One of the coolest algorithms of all time is the use of Newton iterations to compute the "polar decomposition" of a matrix: http://www.cs.wisc.edu/graphics/Courses/838-s2002/Papers/polar-decomp.pdf I believe that this algorithm is used in graphics animation systems. Re quaternions: matrix algorithms can always be used, by simply using the matrix version of a quaternion (either real 4x4 or complex 2x2). I am not aware of any Newton iterations for quaternions that aren't inherited from real/complex numbers (and therefore assume commutativity), or are inherited from more general matrices. *** Challenge *** Are there any such Newton algorithms that work _only_ for quaternions? At 09:09 AM 2/13/2007, Fred lunnon wrote:

Recent discussion of Newton-Raphson iteration led me to reconsider the of the iterative algorithm for reciprocal of a scalar c --- x <- 2 x - a x^2 --- derived via N-R applied to the scalar function of a scalar f(x) = c - 1/x.

This has a matrix analogue (mentioned here a while back, in a thread discussing the shortcomings of Gauss-Seidel iteration) for the inverse of a matrix A --- X <- 2 X - X A X --- which, by a rather nice twist, can actually be employed in inverting the Jacobian matrix required to apply Newton- Raphson to a vector function of a vector variable!

But what matrix calculus framework might permit the matrix iteration to be derived in a fashion analogous to the scalar version? In particular, is it possible to restrict the universe of matrix functions --- as is done for functions of a complex variable, and attempted less successfully for a quaternion variable --- in such a way as to facilitate this?

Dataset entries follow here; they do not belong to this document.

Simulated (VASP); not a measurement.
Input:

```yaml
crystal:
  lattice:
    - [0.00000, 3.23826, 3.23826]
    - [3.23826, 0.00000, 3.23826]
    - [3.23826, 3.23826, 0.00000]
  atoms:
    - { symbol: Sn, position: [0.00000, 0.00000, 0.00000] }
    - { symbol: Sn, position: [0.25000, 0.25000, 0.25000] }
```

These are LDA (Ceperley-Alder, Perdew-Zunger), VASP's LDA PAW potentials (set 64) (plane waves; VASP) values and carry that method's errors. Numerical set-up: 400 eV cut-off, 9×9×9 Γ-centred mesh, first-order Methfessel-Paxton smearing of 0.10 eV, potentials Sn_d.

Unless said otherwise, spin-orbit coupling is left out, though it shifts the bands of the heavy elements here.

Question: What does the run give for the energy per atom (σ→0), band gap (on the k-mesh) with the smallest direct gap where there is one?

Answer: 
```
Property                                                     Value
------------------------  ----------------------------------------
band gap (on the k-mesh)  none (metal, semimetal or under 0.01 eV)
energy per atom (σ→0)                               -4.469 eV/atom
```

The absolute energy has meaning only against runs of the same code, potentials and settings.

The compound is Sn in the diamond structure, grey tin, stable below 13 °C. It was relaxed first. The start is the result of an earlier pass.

There is indeed a recognised topic which appears relevant --- see on the web e.g. Wikipedia; or appendix D of John Dattoro "Convex Optimization & Euclidean Distance Geometry" --- but closer iinspection reveals this to be merely a reworking of tensor notation omitting the subscripts: in particular, the derivative of a matrix function of a matrix variable is a rank 4 object, in effect a Jacobian.

Fred Lunnon